Thursday, 31 March 2016

The Black Company (first novel in the Black Company series)

(Originally posted on Saturday, 16 May 2009)

My rating: 9/10 (very high re-reading value)

This book is written in a quasi first person perspective, as if it were a chronicle of the Black Company. The narrator is the annalist of the company, who sometimes gives his sarcastic commentary. Personally I enjoy first person perspective in books, and this one is done very well.

The Black Company is a mercenary group that can be hired by anyone who is able to pay enough. They unwillingly get into service under “the wrong side” and are caught in a war on a huge scale. They have no other choice as to do what they are paid for as good as they can. They are just trying to survive.

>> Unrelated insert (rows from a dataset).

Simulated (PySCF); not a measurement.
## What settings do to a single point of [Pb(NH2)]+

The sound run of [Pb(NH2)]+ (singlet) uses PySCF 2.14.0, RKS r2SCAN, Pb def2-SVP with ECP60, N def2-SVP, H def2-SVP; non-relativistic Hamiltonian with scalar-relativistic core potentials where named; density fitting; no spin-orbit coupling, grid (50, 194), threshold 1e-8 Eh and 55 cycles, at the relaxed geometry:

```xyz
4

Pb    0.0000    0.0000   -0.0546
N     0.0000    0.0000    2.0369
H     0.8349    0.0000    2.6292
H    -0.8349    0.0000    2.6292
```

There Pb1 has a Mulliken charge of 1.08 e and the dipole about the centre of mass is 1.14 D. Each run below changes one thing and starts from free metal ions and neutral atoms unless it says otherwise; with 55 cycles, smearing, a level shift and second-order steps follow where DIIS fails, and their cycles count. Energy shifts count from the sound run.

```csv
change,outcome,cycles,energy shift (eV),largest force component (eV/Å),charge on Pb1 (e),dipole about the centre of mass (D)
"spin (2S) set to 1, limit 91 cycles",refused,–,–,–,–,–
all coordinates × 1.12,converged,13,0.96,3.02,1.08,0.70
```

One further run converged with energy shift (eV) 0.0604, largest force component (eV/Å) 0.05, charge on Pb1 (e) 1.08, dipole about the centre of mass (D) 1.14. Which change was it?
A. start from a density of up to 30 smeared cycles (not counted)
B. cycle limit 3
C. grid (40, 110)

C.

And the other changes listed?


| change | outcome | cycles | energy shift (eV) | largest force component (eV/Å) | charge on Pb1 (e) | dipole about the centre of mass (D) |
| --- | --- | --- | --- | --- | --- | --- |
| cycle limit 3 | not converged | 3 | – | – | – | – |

Most of the soldiers in its rank consider the Black Company as a family in a sense that they don’t have any other place they could go, or any other thing they could do or want to do. The reader learn hardly anything about their past, which is very good, because the plot is therefore much faster.

One of the things I liked in this novel is the fact that female characters are very strong (this is true for almost all of Glen Cook’s books). The most powerful wizard in this book is a woman. There are also other women playing important roles, although the Black Company itself has no women among its ranks (at least in this novel).

The characters in this book are unforgettable. Even their names work on imagination and are easy to remember. Some of the most memorable characters are evil wizards: Lady, Soulcatcher, Limper, Shapeshifter. Other wizards’ names are also catchy even if they are playing minor parts: Howler, Bonegnasher, Nightcrawler, Hanged Man, Raker, Whisper, Feather, Journey.

The main characters from the Black Company itself are very interesting and likeable: One-Eye, Goblin, Silent, Croaker, Captain, Lieutenant, Hagop, Otto, Elmo. I don’t know any other book from which I remember so many names of the characters. It’s remarkable.

One more important thing. There are NO elves, dwarves, orcs or similar characters in this book. There are some strange creatures, but they live in a certain area of the world called The Plain of Fear. They are not part of the “human world” and their origins are mysterious.

As for the plot: the action starts right from the first page and hardly ever lets up. The book ends with a battle on a huge scale. There is one thing I would like to point out: the fighting scenes are not very personal or detailed. Don’t expect descriptions of sword duels or something similar. Most of the fighting in Glen Cook’s books is based on a broader view.

The parts between fighting scenes are also interesting and fun. This book has a very good balance between different kinds of action and they are all good. Of course that is true if you like Glen Cook’s style of writing and his down to earth approach.

The ideas found in The Black Company are in my opinion very original. Even if some themes are a little similar to other books they are so uniquely put together that they become a whole new concept. Glen Cook’s imagination is exceptional. Combined with his gritty realism, it gives a very entertaining read.

The narration is not smooth, which is a common problem with Glen Cook’s novels. This is the only problem I see. The rest is unforgettable.

Overall for me The Black Company is a very good book. Almost perfect.